3.8. Solutions: Lecture 3#
3.8.1. Exercise 3.1#
ex_3.1.py
#!/usr/bin/python
'''
Create a one-dimensional histogram filled with 5 values and save the histogram image to a `png` file
'''
import matplotlib.pyplot as plt
import numpy as np
def main () :
'''
Funzione che implementa il programma principale
'''
# the sample to be represented as an histogram
sample = [1.3977702773941403, 0.74021968956204, 0.559129026598526, 0.034722468927208275, 1.472659179569878]
fig, ax = plt.subplots (nrows = 1, ncols = 1)
ax.hist (sample,
color = 'orange',
)
ax.set_title ('Histogram example', size=14)
ax.set_xlabel ('variable')
ax.set_ylabel ('event counts per bin')
plt.savefig ('ex_3.1.png')
# ---- ---- ---- ---- ---- ---- ---- ---- ---- ---- ---- ---- ----
if __name__ == "__main__":
main ()
3.8.2. Exercise 3.2#
ex_3.2.py
#!/usr/bin/python
'''
Read the text file [eventi_unif.txt](https://github.com/UnimibFisicaLaboratori/UnimibFisicaLabStatPython/blob/main/book/lectures/Lecture_03/exercises/eventi_unif.txt)

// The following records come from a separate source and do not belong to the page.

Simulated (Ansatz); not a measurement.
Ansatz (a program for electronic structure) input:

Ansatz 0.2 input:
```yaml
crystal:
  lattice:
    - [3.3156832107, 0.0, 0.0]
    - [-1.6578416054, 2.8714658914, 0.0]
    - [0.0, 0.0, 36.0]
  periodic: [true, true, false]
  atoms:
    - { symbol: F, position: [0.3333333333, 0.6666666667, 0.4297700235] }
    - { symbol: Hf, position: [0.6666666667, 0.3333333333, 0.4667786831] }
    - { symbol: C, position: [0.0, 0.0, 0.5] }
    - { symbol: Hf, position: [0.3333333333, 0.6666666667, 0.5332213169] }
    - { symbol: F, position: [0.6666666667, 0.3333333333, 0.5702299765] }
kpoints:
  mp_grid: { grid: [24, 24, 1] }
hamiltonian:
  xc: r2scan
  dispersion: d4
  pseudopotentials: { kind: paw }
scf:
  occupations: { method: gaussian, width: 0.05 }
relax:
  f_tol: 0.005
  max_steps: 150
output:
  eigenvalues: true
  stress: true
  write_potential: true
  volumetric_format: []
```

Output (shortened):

* Print the first 10 positive elements to the screen.
* Count the number of events contained in the file.
* Determine the minimum and maximum values among the numbers saved in the file.
'''
import sys
def main () :
'''
Funzione che implementa il programma principale
'''
if (len (sys.argv) < 2) :
print ('usage:', sys.argv[0], 'inputfile.txt')
sys.exit ()
# read the file
with open(sys.argv[1]) as f:
sample = [float (x) for x in f.readlines()]
for elem in sample[:10]:
print (elem)
print ('total number of events:', len (sample))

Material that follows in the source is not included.